Disciplined Investment Strategies
We understand that managing your assets risk is just as important as growing them. That is why we have invested in resources that provide a broad range of investment products for both life planning and asset management.
What is Sustainable Investing?
Sustainable investing allows investors to align their portfolios with their personal values.The idea of sustainable investing is not new, and many investors relate the term to socially responsible investing (SRI), which is an investment strategy that excludes companies and industries on a basis of moral values (e.g. alcohol consumption, gambling). This type of strategy still exists, but it is important to note that sustainable investing has evolved beyond emphasizing exclusionary screening based on a narrow range of criteria. Today, greater emphasis is placed on which companies to include, rather than exclude, from a portfolio, giving rise to a range of complementary approaches that can be used to implement sustainable investment strategies.
How We Implement Sustainable Investing
The world of sustainable investing can be complex. We have done extensive research in this area and have constructed 3 balanced portfolios that consist of companies that meet the ESG criteria.
More about ESG Investing
The idea of investing in companies that are mindful of the impact their business practices has on the broader society is not new. But the term “ESG” came into wider use in recent years, as it defines a more rigorous way of evaluating companies’ standards for conducting business.
ESG now outlines a specific set of criteria that asset managers and investors can consider to identify companies that meet high standards for corporate responsibility and conscientious business practices. ESG is shorthand for:
Environmental issues that encompass how a company’s business practices affect natural resources, the climate, and other aspects of the environment.
Social standards, which cover a broad range of policies and the relationships that companies have with their employees, their customers, and the communities where they conduct business.
Governance practices, which relate to how a company manages itself and cover a range of business activities, including executive compensation, internal business controls, and the rights granted to shareholders.
Our goal is to maximize our clients' current income to preserve their principal. Going forward, we believe broad diversification will be crucial in pursuing this goal in the income markets.
For income seekers and bond investors, the last three decades have been quite rewarding with high-quality investments producing strong yields and competitive absolute returns. Like too many thirsty people going to the same watering hole for too long, eventually the well dries up. In this situation, the high demand has led to high prices and consequently low yields.
Since the high-quality income "well" is temporarily dried up (or in danger of drying up), the one option is to find another place to dig. Lifetime Wealth Strategies research has identified a wide range of investments, each with varying levels of income objectives, types of risks, and overall complexity that we use in building portfolios that seek to create income.
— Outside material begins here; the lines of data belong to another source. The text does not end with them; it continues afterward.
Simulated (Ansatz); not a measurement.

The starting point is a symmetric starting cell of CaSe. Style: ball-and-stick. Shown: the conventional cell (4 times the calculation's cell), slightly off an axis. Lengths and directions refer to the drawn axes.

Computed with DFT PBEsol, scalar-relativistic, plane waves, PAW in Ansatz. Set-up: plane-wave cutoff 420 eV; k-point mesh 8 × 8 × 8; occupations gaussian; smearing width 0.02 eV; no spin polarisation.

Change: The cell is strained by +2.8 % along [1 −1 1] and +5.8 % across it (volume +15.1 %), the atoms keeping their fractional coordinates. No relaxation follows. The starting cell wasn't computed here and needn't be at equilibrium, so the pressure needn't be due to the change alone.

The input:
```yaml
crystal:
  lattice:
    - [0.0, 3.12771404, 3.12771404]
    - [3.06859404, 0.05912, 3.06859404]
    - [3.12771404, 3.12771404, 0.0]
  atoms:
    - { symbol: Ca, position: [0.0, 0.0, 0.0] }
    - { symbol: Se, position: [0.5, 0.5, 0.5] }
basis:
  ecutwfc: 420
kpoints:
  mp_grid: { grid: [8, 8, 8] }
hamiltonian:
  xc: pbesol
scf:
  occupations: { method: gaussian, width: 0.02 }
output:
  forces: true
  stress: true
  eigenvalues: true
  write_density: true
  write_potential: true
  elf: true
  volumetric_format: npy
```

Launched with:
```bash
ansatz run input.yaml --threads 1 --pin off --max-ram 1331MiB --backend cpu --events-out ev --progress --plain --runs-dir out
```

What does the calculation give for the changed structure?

Some of the products we offer (through LPL Financial):
- Diversified bonds, U.S. & global
- Municipal bonds
- Traded and non-traded real estate investment trusts (REITs)
- Mortgage-backed securities
- Dividend stocks
- Structured products
- Preferred securities
- Business development companies
- Master Limited Partnerships (MLPs)
Tactical Asset Management
Our tactical equity portfolio uses a scoring system based on relative strength to look for asset classes or sectors that are exhibiting performance above an underlying benchmark. We use this information to shift investments from one asset class to another, in our attempt to either avoid trouble or seize emerging opportunities. This strategy is designed for times of higher volatility and is most suitable for clients that are concerned about downside risk of the markets.
Dimensional Fund Advisors
Dimensional Fund Advisors has long been recognized as one of the leaders in applying financial science to the practical world of investing. In 1981, Dimensional introduced innovative strategies that set a new standard for portfolio design.
Dimensional’s revolutionary approach is steeped in extensive academic research on the efficiency of capital markets and the range of forces driving financial outcomes. Dimensional believes:
- The markets are inherently efficient, and when left to a scientific approach, the total long-term returns tend to reward investors.
- Financial markets act as an ally when investors understand that investing isn’t about finding a loophole for a quick gain, but instead committing to a long-term strategy with diversification and risk/reward balance at its core.
ESG investing may be subject to greater volatility than ones that invest more broadly. There is no guarantee that a diversified portfolio will enhance overall returns or outperform a non-diversified portfolio. No strategy assures success or protects against loss.
Tactical allocation may involve more frequent buying and selling of assets and will tend to generate higher transaction cost. Investors should consider the tax consequences of moving positions more frequently
Dimensional Fund Advisors and LPL Financial are separate entities.